Tag Archives: On The Road

B.I.T.S: “On The Road” – Jack Kerouac

kerouacI added On The Road to my reading list this year under the Classics section; books I felt had some cultural or literary significance that are often required in high school curricula but that I had missed during my own teen years. The book has landed on Time’s 100 Best English-Language Novels and lists like this, along with generally being considered the quintessential novel of the Beat Generation, so I felt like it would be worthwhile to have it under the belt.

I’ve started On The Road multiple times in the last few years, never getting Sal much farther than Des Moines in the beginning chapters. For some reason, the book never grabbed me then, and it certainly didn’t grab me now. It took me several weeks to finish this, usually because I’d get bored after a chapter or two.

Quick overview: the book is about Sal Paradise and Dean Moriarty; their friendship and adventures as they travel across America several times and a trip down to Mexico in the late ’40s.

So why did I find myself slogging through this book? I’d attribute it mainly to writing style and characters. First off, this was written in the ’50s, before authors were forced by public demand to write books that kept them turning pages. So this is less a slight towards Kerouac’s style, and more just a recognition that it wasn’t for me. Even the more ethereal stuff, the jazz club scenes or the bordello scene at the end, it’s just felt too foggy for me to really grab on to. Maybe it was a good description of drug use and the general feelings of short-lived euphoria that accompany the lifestyle of the protagonists but I found myself struggling to live in this world.

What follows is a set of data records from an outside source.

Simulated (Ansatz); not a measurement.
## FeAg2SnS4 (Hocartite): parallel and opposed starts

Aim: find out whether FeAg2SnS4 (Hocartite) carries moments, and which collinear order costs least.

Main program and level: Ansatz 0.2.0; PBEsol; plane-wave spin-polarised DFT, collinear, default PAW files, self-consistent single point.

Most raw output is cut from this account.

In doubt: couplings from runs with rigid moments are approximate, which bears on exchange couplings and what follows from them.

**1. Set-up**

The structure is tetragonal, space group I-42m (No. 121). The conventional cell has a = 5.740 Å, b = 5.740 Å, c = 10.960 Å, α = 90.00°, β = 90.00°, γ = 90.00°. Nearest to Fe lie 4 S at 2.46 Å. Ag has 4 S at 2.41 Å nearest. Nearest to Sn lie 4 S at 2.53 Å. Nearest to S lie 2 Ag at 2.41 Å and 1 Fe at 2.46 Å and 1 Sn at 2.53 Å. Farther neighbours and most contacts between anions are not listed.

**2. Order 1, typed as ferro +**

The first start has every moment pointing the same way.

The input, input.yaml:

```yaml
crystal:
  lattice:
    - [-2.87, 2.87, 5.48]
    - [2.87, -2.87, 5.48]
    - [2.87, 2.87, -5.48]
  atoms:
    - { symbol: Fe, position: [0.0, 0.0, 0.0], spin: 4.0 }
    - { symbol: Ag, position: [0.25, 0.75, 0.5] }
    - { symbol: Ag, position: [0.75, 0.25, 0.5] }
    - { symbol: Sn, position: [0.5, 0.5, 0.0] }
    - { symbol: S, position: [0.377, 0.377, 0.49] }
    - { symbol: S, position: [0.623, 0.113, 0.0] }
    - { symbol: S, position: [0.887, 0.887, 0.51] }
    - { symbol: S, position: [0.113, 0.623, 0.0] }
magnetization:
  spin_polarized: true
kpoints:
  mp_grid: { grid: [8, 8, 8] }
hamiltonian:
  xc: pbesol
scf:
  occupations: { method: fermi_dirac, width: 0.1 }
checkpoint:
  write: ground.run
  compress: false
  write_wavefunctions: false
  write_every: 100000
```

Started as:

Aside from that, I just didn’t like Sal, much less Dean. Sal was fine until he betrays himself to be a spineless-ish man who is constantly overpowered by the presence and person of Dean Moriarty. And Dean himself. I haven’t been this annoyed by a character since Holden Caulfield. Dean is reckless, unfaithful, selfish, bordering on ADHD. He’s exactly the kind of person I would not want to be friends with in real life. He floats along the whole book, never taking responsibility for any of his actions, never concerned about the welfare of those around him or the consequences of any of his decisions, nor the repercussions of those decisions on those close to him. He’s the textbook hedonist, always looking for it, for the thing that will make him happy or feel alive.

I have a strong hunch that my negative reaction to this book is by and large contextual. It truly could be the perfect picture of post-WWII disillusionment for 20-somethings. The problem is that I couldn’t make myself care about that as I was reading. From my perspective, these characters were bums, deadbeats. Couldn’t commit, couldn’t stay in one place, couldn’t choose a less glamorous life path even if it meant some semblance of security and safety.

Am I the grumpy middle-aged father in every teen-based story? Am I Red Foreman, or the dancing-hating dad from Footloose? I feel like my thoughts on this book were very white-collar, all-work-and-no-play, dreams-get-you-nowhere, Korean War-vet type of thoughts. I honestly couldn’t help it as I read.

This is the same thing I ran into a few months back when I read Catcher In The Rye. For me, it was contextual. Had I read it in high school, I’m sure I would’ve deeply identified with Holden Caulfield (or Sal and Dean, had I read On The Road in my angsty college years). Reading Holden now is like having to listen to an insufferable teenager whine about why his life is unfair and everybody’s out to get him. Subsequently, reading Dean now is watching people of my current age eschewing smart decisions for a live-fast-die-young sort of lifestyle. Dean’s choices aren’t sustainable, and if they are, they lead to a pretty miserable life, which is where he ended up, multiple wives, kids from all over, no prospects and no future.

Am I just completely off base here? If you’ve read On The Road and it was life-altering for you, tell me why. I feel like I missed something. Or maybe I didn’t and the whole point is that life is sad and the quest for happiness is futile. Either way, not my favorite book.